Wednesday, December 10, 2008

CNN anchor Anderson Cooper and Lisa Ling, National Geographic host and correspondent for the Oprah Winfrey Show, discuss their new CNN documentary Planet in Peril: Battle Lines which examines the growing environmental conflict between an expanding population and limited natural resources.

Guests:

Anderson Cooper and Lisa Ling

Comments [9]

robert from park slope

It is true that Caroline Kennedy has little going for her aside from her name, and that is the point. All "qualified" candidates are sullied by their experience in a politics-as-usual realm.

Dec. 10 2008 11:31 AM
ericka hamburg from staten island

thanks for highlighting CNN's attention to these issues. New Yorkers enjoy insulation from the natural world; witness the contined appearance of fur coats, the resistance to recycling, and the ease of finding shark fin soup in many Chinese restaurants, among many many other issues.

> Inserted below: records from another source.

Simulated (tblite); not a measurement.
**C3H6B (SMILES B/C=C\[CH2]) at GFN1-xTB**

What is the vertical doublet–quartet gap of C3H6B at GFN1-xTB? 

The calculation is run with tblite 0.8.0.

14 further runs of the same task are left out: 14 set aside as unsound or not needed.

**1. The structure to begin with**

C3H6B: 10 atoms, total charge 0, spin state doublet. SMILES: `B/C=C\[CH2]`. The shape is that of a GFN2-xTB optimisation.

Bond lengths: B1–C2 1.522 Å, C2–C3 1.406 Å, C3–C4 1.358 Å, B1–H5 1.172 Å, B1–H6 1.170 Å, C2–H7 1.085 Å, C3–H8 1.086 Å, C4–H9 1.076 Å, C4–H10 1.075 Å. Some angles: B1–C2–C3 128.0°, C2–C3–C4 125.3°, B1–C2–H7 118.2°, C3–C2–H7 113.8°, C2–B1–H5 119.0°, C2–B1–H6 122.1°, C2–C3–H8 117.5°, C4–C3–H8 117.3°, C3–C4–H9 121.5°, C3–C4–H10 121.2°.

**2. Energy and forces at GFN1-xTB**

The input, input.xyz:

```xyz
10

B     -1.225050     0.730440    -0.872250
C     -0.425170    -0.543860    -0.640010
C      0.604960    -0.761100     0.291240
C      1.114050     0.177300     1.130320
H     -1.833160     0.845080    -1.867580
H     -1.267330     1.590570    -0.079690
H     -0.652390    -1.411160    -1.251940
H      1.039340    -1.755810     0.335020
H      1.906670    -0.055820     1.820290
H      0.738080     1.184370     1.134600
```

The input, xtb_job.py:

whatever media highlights these issues should be supported, commercial or non.

Dec. 10 2008 11:17 AM
Josh Karan from Washington Heights

Yipes.
I recently discovered shark steaks for sale at my local fish market.

Had never seen it before.

It was the least expensive type of fish being sold at
$ 4.50 per pound, as compared to $ 9.00 for salmon & more for other fish.
It was also delicious.

I am now contributing to the extinction of another species or is the steak meat a sustainable practice compared to just seeking the fins?

Dec. 10 2008 11:17 AM
Jeffrey Slott from East Elmhurst

So much destruction of other species by human beings in order to feed their egos and/or their libidos. How pathetic and vicious can one animal be? Superior species? Yeah, right...!

Dec. 10 2008 11:13 AM
Andrea from Manhattan

Thanks so much for doing this segment. It is so sad what is happening to our oceans. I'm trying to be open minded but I'm also starting to hate China!

Dec. 10 2008 11:13 AM
Gary from UWS

Brian,

Please ask Anderson if he's seen the 2005 movie "Grizzly Man". If so, we knows what happened in the end when humans attempt to "understand" nature's predators.

Dec. 10 2008 11:11 AM
aulaire from valley cottage, NY

Last night I watched in horror a documentary on the Equator Channel about the giant biomass of echizen jellyfish washing from the Yangtze River across the Yellow Sea to the coasts of Japan. Japanese fishermen hauled in nets filled with tons of these jellyfish and very few fish. To make a long story short, the temperature of the Yellow Sea has risen 3.5 degrees F in the last forty years, making the echizens very happy. The high definition images made the horror sink in in a way reading or hearing about global warming never did. I suddenly realized that global warming spawns a million regional catastrophes and as many terrible challenges. How can we dash around plugging the leaks in the dikes as the warming progresses?

Dec. 10 2008 11:09 AM
Samuel from NYC

Could you ask Lisa Ling if she feels the legalization of hemp in this country could help in the efforts to combat global warming?
Last night there was a great documentary on NGC about marijuana. Kudos to Lisa!

Dec. 10 2008 09:49 AM
Robert from NYC

Not quite sure why WNYC has to go to CNN for these stories! If we want to hear and see them we can go to CNN. Seems you are all becoming one big media without any distinction not approaching the same stories from different perspectives. So why send money to you, WNYC when I can watch it on CNN and enjoy all the commercials as well. Are you considering joining Time Warner too?